I got an apartment on Olympia’s Eastside, and decorated it sparingly. I organized my place like my past was an allergy. Nothing that reminded me too strongly of her, nothing that would trigger a memory to fill my head fast and harsh like a sinus headache. This would be new me, and new me was careful. I knew I wasn’t doing well, and needed to take care of myself, so I hunkered down, built a fire tower at the edge of my heart and rested, watching warily for the glow rising beyond the tree line.

I also brought a book shelf. Not the one this essay’s about. Bookshelf Senior. Books were the first boxes to be unpacked. In my new place I had one couch, three forks, and a coffee cup, my bed was a mattress on the floor, my fridge a shelf of Odwalla, but my bookcase was already built and filled–the single piece of furniture in the corner of an empty room. Books were my attachment to the past, since new me and old me are both obsessed with the things.

I’m not a voracious reader. I’m not continually collecting new books, buying pile after pile that I need to store somewhere. I tend, instead, to read the same things again and again . I have a stable of favorite authors and I move up and down their work like I’m practicing scales. This isn’t devotional and good, this may be a fetish. See, there’s certain sentences and scenes that, when I first read them, made me lose my breath, and I really like that feeling. This lost breath effect doesn’t go away. I can read the same books endlessly and breathlessly because there’s some powerful throb in the words, a bit of life still locked in them.

l think all writing comes first from a powerful, actual experience. You don’t know what this experience will be, you just know it when it sticks with you, when you feel like you’re dissolving and lit up. The best writers are able to condense this inspiration, articulate the heart of the moment. No matter how fictionalized or abstracted the writing gets from that experience, it glows because it started in an actual life. Literature is the closest we can get to being in someone else’s memory, which is probably why I unpacked books first, because I didn’t want to be in mine.
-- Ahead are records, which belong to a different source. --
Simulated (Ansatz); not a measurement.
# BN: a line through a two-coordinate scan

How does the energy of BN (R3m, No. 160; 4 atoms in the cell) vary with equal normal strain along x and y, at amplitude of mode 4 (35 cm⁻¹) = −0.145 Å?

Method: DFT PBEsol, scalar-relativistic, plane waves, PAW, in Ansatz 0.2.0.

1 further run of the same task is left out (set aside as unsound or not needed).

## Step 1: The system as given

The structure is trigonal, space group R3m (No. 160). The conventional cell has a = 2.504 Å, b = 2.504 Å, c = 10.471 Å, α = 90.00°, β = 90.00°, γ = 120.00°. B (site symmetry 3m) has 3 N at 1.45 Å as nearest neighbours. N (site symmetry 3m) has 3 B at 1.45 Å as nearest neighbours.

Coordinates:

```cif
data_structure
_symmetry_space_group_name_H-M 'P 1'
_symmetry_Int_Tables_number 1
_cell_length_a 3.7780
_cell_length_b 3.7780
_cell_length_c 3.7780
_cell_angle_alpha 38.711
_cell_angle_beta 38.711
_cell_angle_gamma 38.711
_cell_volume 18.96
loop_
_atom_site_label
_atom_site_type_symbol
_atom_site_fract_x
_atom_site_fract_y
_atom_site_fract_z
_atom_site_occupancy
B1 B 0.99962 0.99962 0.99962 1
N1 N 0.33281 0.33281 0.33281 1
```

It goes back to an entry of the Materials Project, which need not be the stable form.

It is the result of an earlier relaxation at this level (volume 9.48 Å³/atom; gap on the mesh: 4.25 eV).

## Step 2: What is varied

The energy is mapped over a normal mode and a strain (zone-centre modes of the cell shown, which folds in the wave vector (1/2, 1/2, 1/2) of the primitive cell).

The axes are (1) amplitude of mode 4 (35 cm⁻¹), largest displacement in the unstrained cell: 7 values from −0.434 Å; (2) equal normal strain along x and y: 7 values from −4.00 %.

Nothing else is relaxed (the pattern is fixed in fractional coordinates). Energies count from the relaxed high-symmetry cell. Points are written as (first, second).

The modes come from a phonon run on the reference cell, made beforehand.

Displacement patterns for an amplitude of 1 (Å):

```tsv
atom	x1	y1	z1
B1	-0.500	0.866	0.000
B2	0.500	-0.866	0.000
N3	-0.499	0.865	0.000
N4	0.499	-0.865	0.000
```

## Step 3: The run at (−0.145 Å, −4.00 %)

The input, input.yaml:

My favorite is when an author repeats a feeling throughout their work, the same image or word that continues to appear. Willa Cather loves describing being disappeared by prairie, and perspiration forming a mustache on women’s lips. Charles Portis likes writing about shade tree mechanics jimmying fixes for their crappy cars. China Mieville, no matter how new and alien a world he creates, will inevitably use the word capricious. I like these repetitions because it means they never fully understood the original moment. They had a happy dizziness they tried to contain in a book, but didn’t quite get right, so they tried again in their next one. Their descriptions will get more articulate and assured, but will still not truly explain the memory, still not capture the bright confusion of that first feeling. I don’t know why, but I like this.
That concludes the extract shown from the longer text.